Summary of Facts and Submissions

I. European patent application No. 86 100 040.4 was refused by the Examining Division of the European Patent Office in a decision of 9 April 1991. Against this decision a Notice of Appeal and the appeal fee were submitted on 10 June 1991. In a communication dated 8 October 1991, the Registrar of the Boards of Appeal notified the Appellants that the Statement of Grounds seemed not yet to have been filed and drew their attention to the possibility of filing a request for restitutio in integrum.

II. On 18 December 1991, the Appellants filed a request for restitutio in integrum, paid the corresponding fee and submitted their Statement of Grounds.

III. In support of their request for restitutio, the Appellants have submitted essentially the following:

Certain tasks with regard to the application, such as responding to communications from the Examining Division had been entrusted to an engineer, who was still training for the European Qualifying Examination, and who had newly been hired by the representative of the Appellants. However, matters regarding the appeal were handled by the representative himself, who filed the Notice of Appeal. The representative supervised this assistant primarily in making sure that answers would be provided in due time. The supervision relied on a computerised "follow-up" system that handled hundreds of other applications by the Appellants. At the time, however, it was being replaced by another system, and the transfer of information did not go smoothly, as information regarding the appeal was erased from the first system and not entered into the new one.

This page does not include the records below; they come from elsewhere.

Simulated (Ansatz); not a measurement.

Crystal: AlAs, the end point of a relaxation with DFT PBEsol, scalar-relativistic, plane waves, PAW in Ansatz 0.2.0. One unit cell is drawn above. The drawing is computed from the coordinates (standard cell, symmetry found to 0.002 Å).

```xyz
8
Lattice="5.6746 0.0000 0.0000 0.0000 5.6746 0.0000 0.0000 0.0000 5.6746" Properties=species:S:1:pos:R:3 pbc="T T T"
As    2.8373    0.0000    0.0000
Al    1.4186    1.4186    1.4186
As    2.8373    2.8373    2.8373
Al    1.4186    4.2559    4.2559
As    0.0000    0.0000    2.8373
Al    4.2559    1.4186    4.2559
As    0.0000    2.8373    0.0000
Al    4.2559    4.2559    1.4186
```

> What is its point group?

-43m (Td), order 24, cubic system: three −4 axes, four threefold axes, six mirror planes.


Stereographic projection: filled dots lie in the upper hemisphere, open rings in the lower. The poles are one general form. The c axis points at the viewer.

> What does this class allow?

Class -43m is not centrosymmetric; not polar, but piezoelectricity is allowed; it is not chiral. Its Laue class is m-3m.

A second reason for the failure was that the assistant confused the appeal with other types of communication, in that he expected the EPO to invite the Appellants to file the grounds for appeal. Therefore the mistake was not discovered until they were informed on 8 October 1991 through the communication from the EPO that the statement had not been filed.

Reasons for the Decision

1. The request for restitutio satisfies the formal requirements under Article 122 EPC and is therefore admissible.

2. The loss of rights as a result of the lapse of a time limit is a widely used legal formula in the interest of expedience and for the legal security of third parties. The possibility to be reinstated into such rights under Article 122 EPC thus constitutes an extraordinary remedy, which calls for strict standards of application.

3. The allowability of the request for restitutio depends on whether or not the Appellants can show due care, i.e. that the failure to file their Statement of Grounds occurred in spite of the exercise of all due care required by the circumstances in accordance with Article 122(1) EPC.

In the present case, two issues seem particularly pertinent. The first is whether or not the system used for monitoring deadlines for actions to be taken before the EPO was satisfactory when seen against the specific facts of the case. The second relates to the duties under the requirement of "all due care" incumbent upon a representative who has entrusted tasks to others.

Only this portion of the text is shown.